Monday 23rd May 2022
Strange Case of Dr Jekyll and Mr Hyde is a Gothic novella by Scottish author Robert Louis Stevenson, first published in 1886 and written the previous year whilst he convalesced in Bournemouth allegedly under the influence of morphine. The novella follows Gabriel John Utterson, a London legal practitioner who investigates a series of strange occurrences between his old friend, Dr. Henry Jekyll, and a murderous criminal named Edward Hyde. It is revealed at the end of the novella that Jekyll and Hyde are the same person, with Jekyll transforming into Hyde via an unnamed chemical concoction to live out his darker urges.
Strange Case of Dr Jekyll and Mr Hyde is one of the most famous pieces of English literature, and is considered to be a defining book of the gothic horror genre. The novella has also had a sizeable impact on popular culture, with the phrase “Jekyll and Hyde” being used in vernacular to refer to people with an outwardly good but sometimes shockingly evil nature.

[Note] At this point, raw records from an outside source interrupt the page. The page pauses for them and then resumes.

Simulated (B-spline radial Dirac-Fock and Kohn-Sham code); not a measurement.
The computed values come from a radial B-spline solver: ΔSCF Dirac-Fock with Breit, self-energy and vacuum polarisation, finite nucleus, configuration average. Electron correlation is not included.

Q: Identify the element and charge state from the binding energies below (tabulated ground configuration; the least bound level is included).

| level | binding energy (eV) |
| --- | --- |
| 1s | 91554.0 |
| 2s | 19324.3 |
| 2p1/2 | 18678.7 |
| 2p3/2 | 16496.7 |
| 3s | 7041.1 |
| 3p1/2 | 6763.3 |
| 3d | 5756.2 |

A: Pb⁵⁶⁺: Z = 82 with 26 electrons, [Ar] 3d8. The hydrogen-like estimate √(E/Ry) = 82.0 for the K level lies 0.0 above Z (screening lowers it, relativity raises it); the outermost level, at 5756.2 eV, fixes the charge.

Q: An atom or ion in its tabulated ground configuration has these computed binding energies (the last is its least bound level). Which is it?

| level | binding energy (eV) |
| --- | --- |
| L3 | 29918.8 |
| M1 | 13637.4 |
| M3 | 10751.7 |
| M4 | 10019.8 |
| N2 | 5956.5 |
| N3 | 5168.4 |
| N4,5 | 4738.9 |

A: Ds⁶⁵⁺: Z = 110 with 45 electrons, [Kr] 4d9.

The Dickens Theatre Company who have built up an excellent reputation with their previous productions of A Christmas Carol and Macbeth has now turned its attention to this examination of the duality of human nature. It is part religious allegory, part detective story, part Gothic novel and part metaphor for addiction and substance abuse and the four terrific actors pull it off with aplomb. It is a very difficult story to tell because almost everyone knows the ending however Ryan Philpott’s faithful and economic adaptation, Eric Richard’s taut direction and Paul Higgs’ chilling and atmospheric sound which plays for almost the entire length of the performance blend effortlessly, drawing the audience into the strange tale of a respectable doctor who has created a potion in his laboratory which can turn him into a murderous assassin and is eventually unable to return to his former self.
Dave Keeling gives a wonderfully measured performance as lawyer Utterson who acts as the audience’s eyes and ears as he unravels the mystery, Rob Goll is utterly convincing as both Jekyll and Hyde, Ryan Philpott impresses as both Robert Louis Stevenson and Inspector Newcomen and Louise Faulkner is able to demonstrate her tremendous versatility by playing 7 very different characters. She is particularly moving as Dr Hastie Lanyon when he discovers the truth about his old friend.
This is a performance to savour despite unbearably uncomfortable seats and temperatures that must have been approaching tropical. The Dickens Theatre Company is committed to producing high quality stage adaptations of literary classics studied at Key Stages 2, 3 and 4. It’s such a shame those who have the power still insist on students studying literature written before the twentieth century. I’d love to see this superb company have a crack at something more contemporary.